DENMARK - Danish pension funds produced average net returns of 7.9% on their traditional with-profits pension products in 2011, despite the big price swings seen on European stock markets during the year, industry association F&P reported.

The returns were particularly due to good profits on bond holdings, it said.

Carsten Andersen, deputy director of the association said: “Danish pension companies were able to produce good results in a difficult period, which was marked by great uncertainty on investment markets as a result of the financial crisis.”

While bonds and real estate investments in the with-profits plans both produced solid returns, equities ended the year with a loss of 4.8% on average, F&P said.

Most of the equity losses were from European shares.

On average, between 2007 and 2011, Danish pension companies made an annual return of 4.2% on the products, F&P said.

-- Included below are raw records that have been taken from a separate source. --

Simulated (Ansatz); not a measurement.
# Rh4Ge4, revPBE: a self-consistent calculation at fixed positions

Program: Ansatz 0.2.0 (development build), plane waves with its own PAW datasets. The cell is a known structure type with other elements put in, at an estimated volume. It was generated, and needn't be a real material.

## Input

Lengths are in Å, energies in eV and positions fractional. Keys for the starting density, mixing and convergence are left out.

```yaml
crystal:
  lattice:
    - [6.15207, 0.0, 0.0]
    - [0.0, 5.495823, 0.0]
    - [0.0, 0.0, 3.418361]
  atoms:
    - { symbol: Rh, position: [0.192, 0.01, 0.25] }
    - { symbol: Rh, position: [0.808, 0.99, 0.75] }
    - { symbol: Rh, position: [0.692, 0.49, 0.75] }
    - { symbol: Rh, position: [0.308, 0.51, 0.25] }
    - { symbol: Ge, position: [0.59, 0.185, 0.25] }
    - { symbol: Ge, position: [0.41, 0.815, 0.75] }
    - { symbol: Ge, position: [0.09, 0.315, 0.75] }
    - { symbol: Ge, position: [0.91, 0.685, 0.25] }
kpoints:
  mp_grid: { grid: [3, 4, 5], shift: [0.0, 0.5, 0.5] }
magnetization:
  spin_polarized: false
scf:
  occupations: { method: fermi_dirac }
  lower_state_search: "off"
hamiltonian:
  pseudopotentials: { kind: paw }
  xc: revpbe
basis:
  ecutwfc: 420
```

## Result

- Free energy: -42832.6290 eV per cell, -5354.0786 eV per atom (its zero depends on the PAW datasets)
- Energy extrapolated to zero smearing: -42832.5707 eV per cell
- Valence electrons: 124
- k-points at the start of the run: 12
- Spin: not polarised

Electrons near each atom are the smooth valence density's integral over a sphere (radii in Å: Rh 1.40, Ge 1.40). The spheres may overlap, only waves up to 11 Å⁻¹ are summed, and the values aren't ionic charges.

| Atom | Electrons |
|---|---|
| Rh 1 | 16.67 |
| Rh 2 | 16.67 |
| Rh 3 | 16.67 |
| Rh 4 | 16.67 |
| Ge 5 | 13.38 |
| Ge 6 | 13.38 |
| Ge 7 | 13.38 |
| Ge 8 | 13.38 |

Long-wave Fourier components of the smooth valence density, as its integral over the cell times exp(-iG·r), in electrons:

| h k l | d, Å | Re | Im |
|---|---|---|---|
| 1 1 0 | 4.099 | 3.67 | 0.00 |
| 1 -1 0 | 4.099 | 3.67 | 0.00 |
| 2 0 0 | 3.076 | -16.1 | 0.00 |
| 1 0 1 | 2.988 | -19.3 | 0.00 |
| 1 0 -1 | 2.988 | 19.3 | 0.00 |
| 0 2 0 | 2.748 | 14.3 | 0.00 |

The association said the level of return seen on the products last year was good news for Danish pension customers, but that the current low level of bond yields was putting pressure on guaranteed yields.

At the same time, future regulations on capital - such as Solvency II - meant companies might still need to consolidate.

“The high return therefore helps to ensure guaranteed yields can be maintained,” Anderson said.

Returns for unit-link pension products varied widely, depending on the risk profile of the individual plan.

Products with a high proportion of equities made a loss.

More pension provisions are now placed in the newer unit-linked pensions, according to F&P.

At the end of 2011, 23% of provisions were linked to these products, up from 16% in 2010.

In other news, figures from ATP show that private pension saving in Denmark has cut the proportion of pensioners relying on statutory payments to 45% from 56% in the decade to 2010.

ATP, which runs the labour-market supplementary pension scheme, said the outcome of the 1987 Common Declaration - the three-party agreement meant to ensure labour-market pensions for all - was slowly feeding through.

In 2010, 45% of Denmark’s newest pensioners received only the state old-age pension and the ATP pension, compared with 56% in 2000.

Ole Beier Sørensen, chief analyst at ATP, said: “The development is an important and very positive one, which strengthens the sustainability of the pension system, as well as ensuring more adequate pensions for broad groups of people.”
The proportion had fallen because groups of people had begun to receive money from a labour-market pension scheme for the first time.

This was the case for hourly-paid workers within the industrial, construction, trade, transport and service sectors, who were included in the new labour-market pensions in 1990.

As private pension schemes gradually matured, they would become more important in the overall pensions picture, ATP said.

At the moment, two out of every three kroner of pensions received comes from the state old-age pension and the ATP pension, with labour market and voluntary pensions making up the rest.

But Beier Sørensen said this would change in time.

“In the long term, private schemes will constitute a more effective supplement to the state old-age pension and ATP and account for around half of total pension payments,” he said.